Talk of a potential freeze deal at the meeting in Doha on Sunday has helped oil prices recover from near 12-year lows earlier this year to over $40 per barrel today.
"There's a high expectation that delegates will be able to come out with a positive message, and most don't want to do anything that will undermine this," Richard Mallinson, geopolitical analyst at Energy Aspects, told City A.M.
But there's a limit on just how much fun can had, with the various nations caught between a rock and a hard place.
"Increasing the price of oil benefits the Saudi bottom line, but at the expense of strengthening the competitor they’ve endured low prices for so long to weaken," Lauren McKee, visiting assistant professor at Berea College, said.
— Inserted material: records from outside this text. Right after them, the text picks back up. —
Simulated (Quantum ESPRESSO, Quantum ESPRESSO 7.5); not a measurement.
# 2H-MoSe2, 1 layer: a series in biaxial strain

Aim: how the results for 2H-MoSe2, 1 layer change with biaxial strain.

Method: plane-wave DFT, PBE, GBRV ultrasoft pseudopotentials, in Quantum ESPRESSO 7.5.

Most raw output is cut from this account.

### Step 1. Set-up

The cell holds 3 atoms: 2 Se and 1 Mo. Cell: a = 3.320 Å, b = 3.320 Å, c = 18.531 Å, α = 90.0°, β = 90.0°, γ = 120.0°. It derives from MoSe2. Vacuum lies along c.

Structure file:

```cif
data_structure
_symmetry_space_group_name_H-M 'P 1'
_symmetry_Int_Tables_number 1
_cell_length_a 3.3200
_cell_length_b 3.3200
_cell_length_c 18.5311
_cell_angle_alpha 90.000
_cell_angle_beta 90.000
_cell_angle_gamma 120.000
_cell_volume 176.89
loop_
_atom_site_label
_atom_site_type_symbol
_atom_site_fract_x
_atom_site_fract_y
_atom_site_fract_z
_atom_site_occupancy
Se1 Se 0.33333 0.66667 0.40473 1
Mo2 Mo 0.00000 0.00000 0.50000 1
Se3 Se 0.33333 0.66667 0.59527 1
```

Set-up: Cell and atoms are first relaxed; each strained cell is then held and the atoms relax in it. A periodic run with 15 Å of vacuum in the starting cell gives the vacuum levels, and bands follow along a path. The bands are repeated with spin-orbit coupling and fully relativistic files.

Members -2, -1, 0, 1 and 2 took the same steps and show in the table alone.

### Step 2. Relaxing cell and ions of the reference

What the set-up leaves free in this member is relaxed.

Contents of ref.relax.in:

This has led to market speculation that the real purpose of Sunday's meeting is to stabilise prices around their current level. The IEA expects oil markets to start rebalancing in the second half of this year, as Opec's grand master plan to price out US shale gas producers starts to bear fruit.
But there's a cloud of analyst scepticism over a freeze deal's ability to stem the excess 1m barrels of oil which are pumped into the market everyday.
Recently sanction-free Iran has vowed to return its output to levels enjoyed before the imposition of a US and European Union embargo five years ago.
Similarly, analysts have said there's a chance Libya's new government, which has also refused to take part in a freeze deal, could shake off its various challenges to ramp up output.